Slow NVMe performance
I recently got a Samsung 990 Pro 2TB M.2 drive to be my fast game library folder. Issue I'm having is that the performance seems to be well below expectations.

Running CrystalDiskMark for benchmarking, sequential read and write are about what you'd expect but the random is below half what I see the drive has done in benchmark tests.

[3 test count] [1GiB] [E:72%] [MB/s]

SEQ1M Q8T1 - 6539.62 / 6277.59
SEQ128K Q32T1 - 6528.03 / 6278.32
RND4K Q32T16 - 2463.65 / 1782.94
RND4k Q1T1 - 79.37 / 137.74

Compare that to the numbers on this review: https://www.thessdreview.com/our-reviews/nvme/samsung-990pro-gen-4-ssd-series-review-samsung-reigns-true-yet-again/3/

The sequential speeds are a little under but nothing that stands out to me, but the random speeds seem significantly below. I notice this in games, where friends also have a samsung NVMe - they are loading in to levels significantly faster than me.
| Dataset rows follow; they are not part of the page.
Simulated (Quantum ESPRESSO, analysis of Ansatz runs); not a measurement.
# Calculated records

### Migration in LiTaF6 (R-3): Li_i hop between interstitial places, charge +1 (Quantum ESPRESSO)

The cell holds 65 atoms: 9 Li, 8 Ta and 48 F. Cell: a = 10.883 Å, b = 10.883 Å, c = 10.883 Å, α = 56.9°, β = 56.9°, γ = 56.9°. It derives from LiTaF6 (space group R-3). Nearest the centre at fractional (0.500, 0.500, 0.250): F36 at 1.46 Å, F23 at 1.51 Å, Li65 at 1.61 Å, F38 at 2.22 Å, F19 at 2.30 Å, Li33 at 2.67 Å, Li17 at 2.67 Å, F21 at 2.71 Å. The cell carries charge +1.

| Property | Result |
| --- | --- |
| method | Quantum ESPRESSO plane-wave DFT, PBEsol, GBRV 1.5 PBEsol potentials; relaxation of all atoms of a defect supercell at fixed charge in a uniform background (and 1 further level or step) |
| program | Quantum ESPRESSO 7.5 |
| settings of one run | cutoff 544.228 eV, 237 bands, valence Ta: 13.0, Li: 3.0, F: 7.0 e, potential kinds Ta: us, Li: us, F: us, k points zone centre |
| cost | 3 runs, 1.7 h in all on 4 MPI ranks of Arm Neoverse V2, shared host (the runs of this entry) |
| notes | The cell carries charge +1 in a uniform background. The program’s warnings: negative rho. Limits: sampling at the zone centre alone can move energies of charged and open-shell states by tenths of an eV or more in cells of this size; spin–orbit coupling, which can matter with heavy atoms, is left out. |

I already have a samsing 970 for my OS that has been working great, but I went and downloaded the samsung drivers as well as samsung magician hoping that would help somehow, but nothing changed.

Overall my system is as follows:
ASUS ROG STRIX X570-E GAMING
AMD Ryzen 9 3950X
32 GB RAM @ 3600
GIGABYTE RTX 3070 VISION OC (GV-N3070VISION OC-8GD)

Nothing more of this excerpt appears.